Silver, a roughly $5 trillion market, has been one of the standout performers over the past year. Prices surged amid geopolitical tensions, economic uncertainty, and a weakening U.S. dollar. That backdrop makes the recent price action all the more jarring: how can the world’s second-largest precious metal suddenly fluctuate like a small cap meme stock?

The answer came fast. A more than 30% single-day selloff dragged silverl into a bear market for the first time since 2022. The trigger was a sharp shift in macro sentiment after President Trump nominated Kevin Warsh to chair the Federal Reserve. The announcement sparked a dollar rally, adding immediate pressure to precious metals, and prompting many investors to lock in profits.
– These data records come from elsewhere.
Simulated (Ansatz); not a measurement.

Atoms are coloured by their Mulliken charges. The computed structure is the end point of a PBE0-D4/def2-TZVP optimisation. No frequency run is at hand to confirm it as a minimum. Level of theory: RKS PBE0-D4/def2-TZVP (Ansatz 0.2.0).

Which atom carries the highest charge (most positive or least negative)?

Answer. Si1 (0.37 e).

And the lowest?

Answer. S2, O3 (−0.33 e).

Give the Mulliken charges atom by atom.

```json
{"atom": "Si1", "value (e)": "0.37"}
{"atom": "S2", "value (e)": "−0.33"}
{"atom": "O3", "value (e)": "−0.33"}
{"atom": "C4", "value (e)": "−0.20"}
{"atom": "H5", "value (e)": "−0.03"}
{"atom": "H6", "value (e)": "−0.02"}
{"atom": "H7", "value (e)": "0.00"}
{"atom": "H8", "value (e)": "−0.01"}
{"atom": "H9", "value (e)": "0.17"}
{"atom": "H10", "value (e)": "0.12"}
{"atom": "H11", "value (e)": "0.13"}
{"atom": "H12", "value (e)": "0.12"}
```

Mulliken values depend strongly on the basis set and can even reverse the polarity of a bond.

Warsh, viewed as one of the more establishment-friendly candidates under consideration, helped ease concerns that a Trump loyalist might compromise the Fed’s independence. Trump has spent the past year pressuring the Fed to aggressively lower interest rates despite elevated inflation and tariff uncertainty. Warsh’s nomination reassured investors that U.S. monetary policy credibility would remain intact — at least for now.

Markets reacted swiftly. Silver (XAGUSD) sank as much as 18% in the early hours Thursday, with spot prices sliding toward the high $70s per ounce and futures following closely behind. Days of gains were erased in hours, sending short-term volatility to levels rarely seen in major commodities.

XAGUSD Chart by TradingVIew

The violence of the move is hard to ignore, especially after silver rallied roughly 150% in 2025. Swings of this magnitude are far more typical of thinly traded equities than of one of the world’s largest commodity markets.

As a result, comparisons to meme stocks like GameStop are growing louder. Momentum traders, rather than fundamentals, appear to be setting the pace. Gold (XAUUSD) also whipsawed, dropping more than 4% before stabilizing near $5,000, but silver’s smaller and more speculative market amplified the damage.

So what’s the takeaway? When leverage and hype dominate, even the biggest markets can start behaving like small caps. Speculation has driven much of the recent price action, with fast money entering quickly and exiting even faster. In that environment, buyer discipline suddenly matters a lot.

Bottom line for traders: the recovery may be real, but volatility is the price of admission.